Source code for torchtime.impute

"""
=======================
Missing data imputation
=======================

The following functions are provided to impute missing time series data:

* `Replace missing data with a fixed value <#torchtime.impute.replace_missing>`_
* `Forward imputation <#torchtime.impute.forward_impute>`_
"""

import torch
from torch import Tensor


[docs]def replace_missing(input: Tensor, fill: Tensor, select: Tensor = None) -> Tensor:
    """**Replace missing data with a fixed value by channel.**

    Imputes missing data by replacing all ``NaNs`` with a fixed value by channel. Fill
    values are specified by the ``fill`` argument. All channels are imputed by default,
    however a subset can be imputed by passing the indices to ``select``.

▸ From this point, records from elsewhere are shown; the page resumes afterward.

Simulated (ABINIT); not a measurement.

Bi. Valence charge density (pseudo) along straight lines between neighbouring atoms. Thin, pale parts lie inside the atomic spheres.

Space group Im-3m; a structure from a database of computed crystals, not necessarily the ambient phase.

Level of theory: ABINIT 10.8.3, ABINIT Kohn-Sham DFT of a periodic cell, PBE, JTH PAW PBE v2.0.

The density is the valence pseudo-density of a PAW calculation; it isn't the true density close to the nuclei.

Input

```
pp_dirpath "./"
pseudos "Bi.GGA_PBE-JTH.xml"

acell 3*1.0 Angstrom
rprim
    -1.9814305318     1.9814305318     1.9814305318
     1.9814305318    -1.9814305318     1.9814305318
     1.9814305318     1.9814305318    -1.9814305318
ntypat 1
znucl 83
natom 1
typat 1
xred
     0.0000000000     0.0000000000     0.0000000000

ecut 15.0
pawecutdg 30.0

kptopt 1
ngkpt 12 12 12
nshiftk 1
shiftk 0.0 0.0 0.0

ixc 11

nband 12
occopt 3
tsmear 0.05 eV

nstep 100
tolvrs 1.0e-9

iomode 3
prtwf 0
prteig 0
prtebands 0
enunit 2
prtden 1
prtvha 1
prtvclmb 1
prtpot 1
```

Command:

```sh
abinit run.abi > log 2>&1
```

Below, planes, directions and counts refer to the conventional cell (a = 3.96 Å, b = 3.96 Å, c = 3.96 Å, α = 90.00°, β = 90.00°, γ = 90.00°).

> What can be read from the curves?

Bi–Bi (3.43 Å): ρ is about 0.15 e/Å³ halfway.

    A common choice of ``fill`` is the mean of each channel in the training data. Under
    this approach, no knowledge of the time series at times *t > i* is required when
    imputing values at time *i*. This is essential if you are developing a model that
    will make online predictions.

    Args:
        input: The tensor to impute. The final dimension must hold channel data.
        fill: Fill values for each channel in the same order as the data. ``fill`` must
            be the same length as the number of channels to be imputed i.e. the number
            of channels in the data or the length of ``select`` if shorter.
        select: Indices for the channels to be imputed (by default all channels are
            imputed).

    Returns:
        Imputed time series.
    """
    assert type(fill) is Tensor, "argument 'fill' must be a Tensor"
    if select is None:
        assert fill.size(0) == input.size(
            -1
        ), "Tensor 'fill' must have same number of channels as input ({})".format(
            input.size(-1)
        )
        select = torch.arange(input.size(-1))
    else:
        assert type(select) is Tensor and fill.size(0) == len(
            select
        ), "'select' must be a Tensor the same length as 'fill' ({})".format(
            fill.size(0)
        )
    # Replace missing values by channel
    output = input.clone()
    j = 0
    for i, channel in enumerate(torch.unbind(output, dim=-1)):
        if i in select:
            channel.nan_to_num_(fill[j])
            j += 1
    return output


[docs]def forward_impute(input: Tensor, fill: Tensor = None, select: Tensor = None) -> Tensor:
    """**Replace missing data with last observation carried forward.**

    Missing data (``NaNs``) are replaced by the previous observation in the channel.

    If the initial value(s) of a channel is ``NaN`` this is replaced with the respective
    value in ``fill`` (only required if an initial value is ``NaN``). All channels are
    imputed by default, however a subset can be imputed by passing the indices to
    ``select``.

    A common choice of ``fill`` is the mean of each channel in the training data. Under
    this approach, no knowledge of the time series at times *t > i* is required when
    imputing values at time *i*. This is essential if you are developing a model that
    will make online predictions.

    .. note::
        Only ``input`` tensors with 3 or fewer dimensions are currently supported. The
        final dimension must hold channel data.

    Args:
        input: The tensor to impute. The final dimension must hold channel data.
        fill: Fill values for each channel in the same order as the data. ``fill`` must
            be the same length as the number of channels to be imputed i.e. the number
            of channels in the data or the length of ``select`` if shorter.
        select: Indices for the channels to be imputed (by default all channels are
            imputed).

    Returns:
        Imputed time series.
    """
    assert len(input.size()) >= 2, "Tensor 'input' must have at least two dimensions"
    if select is None:
        select = torch.arange(input.size(-1))
    # Last observation carried forward (all channels)
    x = input.transpose(-2, -1)  # shape (n, c, s)
    x_mask = torch.logical_not(torch.isnan(x))
    x_mask = torch.cummax(x_mask, -1)[1]
    x_imputed = x.gather(-1, x_mask)
    x_imputed = x_imputed.transpose(-2, -1)  # shape (n, s, c)
    # Update selected channels with imputed data
    output = input.index_copy(-1, select, x_imputed[..., select])
    # Fill initial NaNs
    if torch.sum(torch.isnan(output[..., select])) > 0:
        assert fill is not None, "argument 'fill' must be provided"
        output = replace_missing(output, fill, select)
    return output